More than 80,000 people descended on San Mateo in California’s Silicon Valley this weekend for the fifth annual Maker Faire, the world’s largest DIY — or Do-It-Yourself — festival.
There were rocket ships and robots, steampunked pianos, model trains, a Lego city, electric fireflies, a neuron-shaped fire sculpture and a pyrotechnic art piece that looked like a fire engine shooting flames into the air.
Everywhere strange vehicles zoomed by — electric cupcake cars, a giant giraffe robot, bicycles in every shape and size imaginable. (Much of the focus of these projects, and at the faire more generally, was on alternative energy.)
A life size Mousetrap game, complete with an interactive kinetic sculpture on a 6,500 square foot game board, drew huge crowds.
Photo by Patrick Giblin
But people flock to Maker Faire to do more than just observe. (After all, this is DIY.) So festival-goers — like the author and her two sons — rolled up their sleeves and got busy. There were opportunities to weld, solder, mill and knit.

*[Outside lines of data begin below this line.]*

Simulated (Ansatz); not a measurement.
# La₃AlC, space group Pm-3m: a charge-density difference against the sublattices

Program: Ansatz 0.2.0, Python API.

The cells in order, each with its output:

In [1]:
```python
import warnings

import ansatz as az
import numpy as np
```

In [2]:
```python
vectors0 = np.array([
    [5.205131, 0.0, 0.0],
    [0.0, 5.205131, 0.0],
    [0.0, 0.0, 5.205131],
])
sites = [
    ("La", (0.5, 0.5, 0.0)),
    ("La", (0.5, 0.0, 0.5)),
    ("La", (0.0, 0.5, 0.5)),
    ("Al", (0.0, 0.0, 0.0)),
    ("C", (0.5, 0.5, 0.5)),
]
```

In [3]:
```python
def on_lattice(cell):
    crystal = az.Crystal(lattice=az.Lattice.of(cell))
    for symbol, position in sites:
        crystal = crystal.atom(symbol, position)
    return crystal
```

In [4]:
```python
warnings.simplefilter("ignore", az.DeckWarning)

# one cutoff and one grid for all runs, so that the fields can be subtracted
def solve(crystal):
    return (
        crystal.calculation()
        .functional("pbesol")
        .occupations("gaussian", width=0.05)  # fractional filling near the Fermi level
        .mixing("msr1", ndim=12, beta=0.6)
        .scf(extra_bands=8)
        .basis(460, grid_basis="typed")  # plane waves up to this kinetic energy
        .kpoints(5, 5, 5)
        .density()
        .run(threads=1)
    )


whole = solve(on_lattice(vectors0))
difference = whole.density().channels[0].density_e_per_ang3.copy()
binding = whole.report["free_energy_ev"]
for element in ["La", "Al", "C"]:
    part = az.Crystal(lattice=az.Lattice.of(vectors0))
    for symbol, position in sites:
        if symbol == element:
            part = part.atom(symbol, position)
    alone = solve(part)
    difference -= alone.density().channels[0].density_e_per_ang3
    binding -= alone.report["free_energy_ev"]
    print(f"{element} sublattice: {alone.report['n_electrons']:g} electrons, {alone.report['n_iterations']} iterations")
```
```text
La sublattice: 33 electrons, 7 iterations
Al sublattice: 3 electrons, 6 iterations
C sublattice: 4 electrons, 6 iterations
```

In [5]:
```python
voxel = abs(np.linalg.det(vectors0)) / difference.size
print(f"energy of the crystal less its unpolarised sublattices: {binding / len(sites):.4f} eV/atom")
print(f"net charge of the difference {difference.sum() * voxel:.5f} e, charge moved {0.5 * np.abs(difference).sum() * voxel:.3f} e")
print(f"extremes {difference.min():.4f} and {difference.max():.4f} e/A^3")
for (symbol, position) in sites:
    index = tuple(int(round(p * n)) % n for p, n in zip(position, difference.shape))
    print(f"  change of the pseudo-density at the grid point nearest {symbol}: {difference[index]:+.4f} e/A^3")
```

The DIY phenomenon is attracting renewed interest these days, in part because the idea of making and fixing things (instead of just buying new things) is back in vogue, or, at least, being reconsidered by a new generation who were growing up just as many of the hands-on trades began to decline in America. (See Jeffrey Brown’s conversation with author Matthew Crawford, who wrote “Shop Class as Soul Craft”.)
In response to this growing popularity, the Maker Faire is expanding to other parts of the country. There’s a call for DIY entries in Detroit and New York, where similar events will be held later this yeat.